The Free Lance-Star – 8 Jul 1974 by Steve Becker
West dealer, Neither Side Vulnerable
Opening lead — queen of spades.
The value of a hand is often greatly affected by bids the other players make, and a good part of what is called bidding skill rests on how well one is able to re-evaluate a hand as the picture keeps changing.
Here is a dramatic example of the principle from the 1972 national team of four championship. Probably most players would pass with the West hand, but Mike Becker, son of this writer, opened the bidding as dealer with a club. North bid a diamond, which East (Andy Bernstein) passed. A double by East would have been for takeout, in their partnership style, and Bernstein therefore felt constrained to pass.
Despite his anemic values, West decided to compete further when he doubled for takeout after South’s pass of a diamond. East was happy to let the double stand, but South was not. He ran to one heart.
Sensing that the opponents were in deep trouble, West this time doubled for penalties and, after North had made an SOS redouble, also doubled one spade which became the contract.
West’s bidding was indeed remarkable. He had opened with absolutely minimum values and then proceeded to double every time it was his turn — just as though he had opened the bidding on a super hand.

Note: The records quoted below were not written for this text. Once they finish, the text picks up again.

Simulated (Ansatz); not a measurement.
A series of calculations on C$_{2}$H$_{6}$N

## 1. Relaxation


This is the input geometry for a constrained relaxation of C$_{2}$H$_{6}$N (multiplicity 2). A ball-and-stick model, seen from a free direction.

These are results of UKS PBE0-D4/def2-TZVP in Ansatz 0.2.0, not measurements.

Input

Moreover, West made the effective opening lead of the queen of spades. Declarer ducked in dummy quite naturally assuming that West had the Q J and East the ace, whereupon West played the ace and another spade.
South eventualy went down three for a loss of 500 points, though he could have saved a trick in the later play. West was excepcionally well rewarded for recognizing that even a minimum opening bid sometimes changes the complexion completely and becomes a powerhouse.